The information theorist  $\text{Robert G. Gallager}$  dealt already in 1963 with the following problem:

  • Given a random vector  $\underline{x} = (x_1, \, x_2, \hspace{-0.04cm} \text{ ...} \hspace{0.08cm} , x_n)$  with  $n$  binary elements  $x_i ∈ \{0, \, 1\}$.
  • Known are all probabilities  $p_i = {\rm Pr}(x_i = 1)$  and  $q_i = {\rm Pr}(x_i = 0) = 1 - p_i$  with index  $i = 1, \hspace{-0.04cm}\text{ ...} \hspace{0.08cm} ,\ n$.
  • What we are looking for is the probability that the number of  "ones"  in this vector is even.
  • Or expressed using the  "Hamming weight":   What is the probability  ${\rm Pr}[w_{\rm H}(\underline{x}) {\rm \ is \ even}]$?

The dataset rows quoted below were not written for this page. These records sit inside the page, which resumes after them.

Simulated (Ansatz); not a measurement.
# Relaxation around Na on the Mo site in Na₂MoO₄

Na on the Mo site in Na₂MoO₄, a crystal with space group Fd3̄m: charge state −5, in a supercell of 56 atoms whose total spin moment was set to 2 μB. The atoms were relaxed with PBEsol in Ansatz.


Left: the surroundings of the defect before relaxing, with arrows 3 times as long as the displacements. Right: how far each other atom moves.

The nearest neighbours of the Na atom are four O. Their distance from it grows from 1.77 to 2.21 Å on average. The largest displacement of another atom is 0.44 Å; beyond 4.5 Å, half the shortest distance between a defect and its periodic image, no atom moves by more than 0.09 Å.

The graph illustrates the task for the example  $n = 4$  and  $p_1 = 0.2$,  $p_2 = 0.9$,  $p_3 = 0.3$  and  $p_4 = 0.6$.

  • For the row highlighted in green   ⇒   $\underline{x} = (1, \, 0, \, 0, \, 1)$  holds  $w_{\rm H}(\underline{x}) = 2$  and
$${\rm Pr}(\underline{x}) = p_1 \cdot q_2 \cdot q_3 \cdot p_4 = 0.0084.$$
  • Blue font means  "$w_{\rm H}(\underline{x})$  is even".  Red font stands for  "$w_{\rm H}(\underline{x})$  is odd."
  • The probability  ${\rm Pr}[w_{\rm H}(\underline{x}) {\rm \ is \ even}]$  is the sum of the blue numbers in the last column.
  • The sum of the red numbers gives  ${\rm Pr}[w_{\rm H}(\underline{x}) {\rm \ is \ odd}] = 1 - {\rm Pr}[w_{\rm H}(\underline{x}) {\rm \ is \ even}]$.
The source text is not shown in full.